Data-dependent Regularization and Sample Complexity of Deep Neural Networks

In this talk, we study the regularization for deep learning. First, we show that for a simple data distribution, training neural network with an l_2 regularization has provably better sample complexity than the Kernel method with random feature kernel or the neural tangent kernel (NTK). Second, we improve the sample complexity bounds of deep neural networks by introducing a complexity measure of the hypothesis that depends on the training data. Adding the complexity measure as a regularizer also leads to empirically better generalization performance.

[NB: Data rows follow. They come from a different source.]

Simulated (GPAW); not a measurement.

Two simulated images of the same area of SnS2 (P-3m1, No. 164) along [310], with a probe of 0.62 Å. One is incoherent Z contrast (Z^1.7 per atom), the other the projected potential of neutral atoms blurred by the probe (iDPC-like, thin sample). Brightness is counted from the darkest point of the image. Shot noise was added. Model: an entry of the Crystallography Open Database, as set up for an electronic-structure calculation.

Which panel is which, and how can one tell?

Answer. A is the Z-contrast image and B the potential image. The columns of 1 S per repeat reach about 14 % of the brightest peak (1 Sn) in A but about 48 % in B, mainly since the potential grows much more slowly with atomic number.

  1. C. Wei and T. Ma, Data-dependent Sample Complexity of Deep Neural Networks via Lipschitz Augmentation, NeurIPS 2019,
  2. C. Wei, J. Lee, Q. Liu, and T. Ma, Regularization Matters: Generalization and Optimization of Neural Nets v.s. their Induced Kernel, NeurIPS 2019,

Tengyu Ma

Professor Tengyu Ma is an assistant professor of computer science and statistics at Stanford. His research interests broadly include topics in machine learning and algorithms, such as non-convex optimization, deep learning and its theory, reinforcement learning, representation learning, distributed optimization, convex relaxation (e.g. sum of squares hierarchy), and high-dimensional statistics.

Professor Ma received his Ph.D. from the Computer Science Department at Princeton University where he was advised by Professor Sanjeev Arora. He completed his undergraduate study in Professor Andrew Chi-Chih Yao’s CS pilot class at Tsinghua University. Professor Ma has received numerous awards, including NeurIPS 2016 best student paper award, etc.